Not clear if you are referring to "rotary stop adjustment" (see Fig 2.12 below), but setup I have limited familiarity with was same as factory. Haven't worked on Weber conversions in a while, but obviously, some linkages may be different. Maybe this will help:


c_115b.jpg
00004004_z.jpg

autobooks_manual_037.jpg
c_115.jpg
 
I think there is a single adjustment screw on the linkage to synchronize the carbs but I am pretty sure the idle adjustment screws are on each carburetor for both Zenith and Weber. There is an adjustable stop on the linkage that is used to increase the rpm while adjusting ignition timing but that should not be used to adjust idle rpm.
 
I think that answers my question. The "rotary shaft adjustment screw" shown above is, I think, only present on the original Zenith linkage but not on the aftermarket Weber linkage. You're saying even if it were there it should only be used for timing, not for normal idle adjustment. Got it. Thanks.
 
Correct, and to dial in proper idle, you'll need vacuum gauge(s), air meter(s), or a hose to listen to the carbs with in order to sync them.

I think that answers my question. The "rotary shaft adjustment screw" shown above is, I think, only present on the original Zenith linkage but not on the aftermarket Weber linkage. You're saying even if it were there it should only be used for timing, not for normal idle adjustment. Got it. Thanks.
 
Having just done a Zenith yesterday...

Are you using a vacuum retard side to your distributor?
Do you still have the smog stuff hooked up?
If no smog stuff is left you don't need retard and your idle will jump up.

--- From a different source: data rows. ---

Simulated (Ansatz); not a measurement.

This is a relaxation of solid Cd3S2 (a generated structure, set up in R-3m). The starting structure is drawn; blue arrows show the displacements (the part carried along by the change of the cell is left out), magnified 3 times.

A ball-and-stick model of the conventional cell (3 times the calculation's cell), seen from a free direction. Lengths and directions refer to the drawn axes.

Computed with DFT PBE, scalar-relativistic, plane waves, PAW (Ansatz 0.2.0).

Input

Did you hand crank your engine to see TDC at the dampener and at the bellhousing?
Mark that spot with some silver paint and move 7 more teeth to the right and mark that spot too.
Different years use different marks, ballbearings and pins [short and long] letters [Z} and lines and 5 speed conversions screw things up even more. I verify and mark every flywheel for good reasons.
7 teeth after TDC is where you need to be at 1800 rpm on a cs with the vacuum line plugged and disconnected. [360 degrees divided by 116 teeth = 3.1 teeth]
[22 degrees divided by 3.1 = 7]
 
This is de-smogged car. When I first looked at the distributor, NEITHER the advance nor the retard side were hooked up. I ran a vacuum line from the advance side to the port just above the base of one of the Webers. I located the T|O line on the damper and marked it and the reference mark on the front cover with White-Out. I also found the TDC mark and the ball in the flywheel and marked them. Good tip about counting teeth -- didn't know that one. This was originally a carburetted car, so you're right about not knowing the true provenance of the marks. I did a quick timing using my advance timing light, setting the total advance to 36 degrees. I'll recheck it tomorrow using an RPM gauge. Thanks.